Bokeh is a free collection of 75 HD lens dirt textures for use in your HitFilm projects.
Interested in how I did it? Want to make your own at home? Let’s get started!
You will need:
- Camera capable of shallow depth of field (I used the Canon T3i with an 18-135mm lens)
- Several CD cases
- Strong flashlight(s)
Part 1 – The Setup
You’re going to want to do this in a dark room, and for me the place that happened to fill this criteria was my bathroom. Although it was uncomfortable to set up (I was kneeling on tile to take the pictures), it worked well. I put my camera up against the mirror and the empty CD case on the edge of the sink.
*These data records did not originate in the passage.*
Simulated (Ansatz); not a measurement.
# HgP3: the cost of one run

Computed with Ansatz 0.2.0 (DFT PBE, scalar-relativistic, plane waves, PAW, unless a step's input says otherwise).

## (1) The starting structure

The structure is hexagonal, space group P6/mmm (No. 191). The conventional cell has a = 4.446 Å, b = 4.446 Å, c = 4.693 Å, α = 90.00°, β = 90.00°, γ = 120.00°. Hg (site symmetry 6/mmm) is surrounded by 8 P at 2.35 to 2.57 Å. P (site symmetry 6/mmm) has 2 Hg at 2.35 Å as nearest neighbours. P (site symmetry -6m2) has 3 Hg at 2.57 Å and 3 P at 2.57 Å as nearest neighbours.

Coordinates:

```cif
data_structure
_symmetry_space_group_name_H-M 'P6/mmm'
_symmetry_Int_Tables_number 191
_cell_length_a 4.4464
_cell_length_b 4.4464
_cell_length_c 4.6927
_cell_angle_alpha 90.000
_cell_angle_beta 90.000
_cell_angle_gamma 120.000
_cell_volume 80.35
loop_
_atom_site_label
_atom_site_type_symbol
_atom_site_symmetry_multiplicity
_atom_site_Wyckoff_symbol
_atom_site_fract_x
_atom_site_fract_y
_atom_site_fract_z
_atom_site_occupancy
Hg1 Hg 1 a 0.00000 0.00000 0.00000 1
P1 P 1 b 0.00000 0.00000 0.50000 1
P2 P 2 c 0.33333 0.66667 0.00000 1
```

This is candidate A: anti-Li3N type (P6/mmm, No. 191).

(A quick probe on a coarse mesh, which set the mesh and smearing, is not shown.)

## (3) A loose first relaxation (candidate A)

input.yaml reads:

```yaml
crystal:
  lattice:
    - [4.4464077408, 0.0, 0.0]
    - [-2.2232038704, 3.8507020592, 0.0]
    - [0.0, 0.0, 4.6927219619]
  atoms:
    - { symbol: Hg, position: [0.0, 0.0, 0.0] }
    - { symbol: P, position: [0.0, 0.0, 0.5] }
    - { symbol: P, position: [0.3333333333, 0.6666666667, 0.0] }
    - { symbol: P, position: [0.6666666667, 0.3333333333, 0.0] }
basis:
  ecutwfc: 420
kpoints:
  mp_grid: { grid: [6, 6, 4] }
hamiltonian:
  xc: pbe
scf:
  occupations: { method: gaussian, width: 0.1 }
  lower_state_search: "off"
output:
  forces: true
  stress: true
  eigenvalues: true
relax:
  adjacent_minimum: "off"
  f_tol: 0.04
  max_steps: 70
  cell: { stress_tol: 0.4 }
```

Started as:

Part 2 – Taking the Pictures
I dirtied up the CD front panel with fingerprints, dirt, and water that I allowed to dry. Zoom your lens in until the case fills the frame, turn off the lights, and shine the flashlight at an angle into the lens. I found that splashing the case with various amounts of water and then un-focusing the camera worked really nicely. The water reflected the light and created good looking bokehs.
Part 3 – Adding Variety
Putting the light at an angle might result in parts of the CD case left in darkness; fill these in with another flashlight. I discovered that different lights created various colors. My iPhone, for whatever reason, was golden and added a more shimmery rainbow look to the droplets. My LED flashlight was the strongest and covered the most of the lens. Try experimenting with distance as well: move the camera right up next to the case instead of zooming in, or back up the flashlight so that it fills the whole frame. Changing the focal length can make your bokehs bigger or smaller.
Part 4 – The Edit
Import your photos onto your computer to take a closer look at them. In some cases, the camera lens writing or artifacts from the flashlight were visible in the pictures. I just painted or blurred them out using Photoshop.
And that’s it! You can get a substantial amount of variety out of several CD cases and a few flashlights. Just keep changing the variables: focal length, amount of water, distance to camera, type/direction of light. Let me know if you come up with any other tips and I’ll be sure to add them here. Thanks for reading!